Artist

Liberty Ellman

Genre: Jazz ,Jazz-Funk ,M-Base ,Post-Bop ,Jazz Instrument ,Guitar Jazz
Origin: U.S.A
Listen on Coda
Liberty Ellman leads bands and serves as a go-to session guitarist and composer across numerous projects, most notably as a founding member of Henry Threadgill’s Zooid. He not only performed on the Pulitzer Prize-winning In for a Penny, In for a Pound but also handled its production and mixing duties. Additional collaborations, both onstage and in recording studios, link him to forward-thinking jazz figures such as Joe Lovano, Myra Melford’s Snowy Egret, Wadada Leo Smith, and others. Among his own releases, the 1998 album Orthodoxy fused unusual meters, brooding motifs, and hip-hop touches within a jazz framework. Tactiles, issued in 2003, highlighted his compositional maturity through shifting M-Base-derived textures—both abstract and straightforward—alongside meticulously crafted yet unconventional rhythmic patterns. Two years afterward came Ophiuchus Butterfly, which ventured further with intricate interlocking grooves, angular melodic phrasing, and layered rhythmic complexity set against unexpected harmonic foundations. Following the well-received 2015 recording Radiate, Ellman earned the top Rising Star Guitarist distinction in the 2016 DownBeat Critics Poll. Beyond jazz circles he has partnered with hip-hop acts Midnight Voice and the Coup plus EDM producer Joaquin “Joe” Claussell. Studio expertise in mixing, mastering, and production has further defined his path, encompassing work with artists from Chico Freeman and Tyshawn Sorey to Kris Davis and Gregory Porter, notably including the latter’s Grammy-nominated Be Good.

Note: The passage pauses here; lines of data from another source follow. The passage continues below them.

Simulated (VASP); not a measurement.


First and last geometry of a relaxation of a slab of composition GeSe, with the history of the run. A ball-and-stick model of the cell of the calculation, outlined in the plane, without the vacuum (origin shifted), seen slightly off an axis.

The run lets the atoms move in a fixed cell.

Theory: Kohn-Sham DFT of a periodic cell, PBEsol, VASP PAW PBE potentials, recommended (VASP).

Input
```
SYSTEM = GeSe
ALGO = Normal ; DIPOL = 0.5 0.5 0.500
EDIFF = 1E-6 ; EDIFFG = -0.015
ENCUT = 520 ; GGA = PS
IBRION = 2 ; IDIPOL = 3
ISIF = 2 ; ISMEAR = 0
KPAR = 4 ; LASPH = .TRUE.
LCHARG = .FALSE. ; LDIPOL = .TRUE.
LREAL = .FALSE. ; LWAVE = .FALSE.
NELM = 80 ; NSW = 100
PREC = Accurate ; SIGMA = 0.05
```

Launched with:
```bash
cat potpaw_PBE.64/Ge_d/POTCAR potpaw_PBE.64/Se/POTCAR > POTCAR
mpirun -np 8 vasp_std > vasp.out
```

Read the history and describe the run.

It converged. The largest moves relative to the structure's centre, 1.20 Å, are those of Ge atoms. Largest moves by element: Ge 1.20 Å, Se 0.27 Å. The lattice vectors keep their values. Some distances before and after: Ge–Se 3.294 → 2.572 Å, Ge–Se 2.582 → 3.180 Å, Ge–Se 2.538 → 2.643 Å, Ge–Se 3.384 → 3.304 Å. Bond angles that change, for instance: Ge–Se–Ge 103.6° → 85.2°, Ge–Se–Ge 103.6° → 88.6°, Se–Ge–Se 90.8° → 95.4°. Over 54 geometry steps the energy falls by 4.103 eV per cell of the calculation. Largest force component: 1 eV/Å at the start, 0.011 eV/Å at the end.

Although born in London in 1971 and raised in New York and on the U.S. West Coast, Ellman participated actively in the Bay Area arts scene, performing alongside kindred spirits Vijay Iyer and Eric Crystal, contributing to hip-hop ensembles the Coup and Midnight Voices, and writing pieces for the San Francisco Mime Troupe. There he absorbed the M-Base Collective’s aesthetic principles through Iyer and fellow musicians. In early 1997 Ellman launched Red Giant Records, which issued his debut Orthodoxy along with projects by Iyer, Crystal, and Midnight Voices. After moving to New York in late 1998 he recorded for the dance-music labels Spiritual Life, began performing with saxophonist Rudresh Mahanthappa, appeared regularly with his own trio, and joined the touring band of M-Base originator Greg Osby.

Ellman entered Henry Threadgill’s Zooid sextet in 2000 as its acoustic guitarist alongside tubist Jose Davila. Zooid’s 2001 Pi debut Up Popped the Two Lips initiated an extended period of work and study under Threadgill. Ellman’s own Pi album Tactiles appeared in 2003, featuring bassist Stephan Crump, drummer Eric Harland, alto saxophonist Osby, and tenorman Mark Shim. He also contributed to Vijay Iyer and Mike Ladd’s cross-disciplinary In What Language. The next year he both played on and mastered Zooid’s Pop Start the Tape, Stop while also appearing on Groove Collective’s Grammy-nominated People People, Music Music. Beginning in 2005 he served as mixing and mastering engineer for trumpeter Graham Haynes & Hardedge across three albums through 2006, the year he released his own widely praised Ophiuchus Butterfly. That ensemble comprised drummer Gerald Cleaver, bassist Stephan Crump, Zooid colleague Jose Davila on tuba, and longtime associates Mark Shim and Steve Lehman on tenor and alto saxophones. Despite strong critical response, nine years passed before another leader date emerged.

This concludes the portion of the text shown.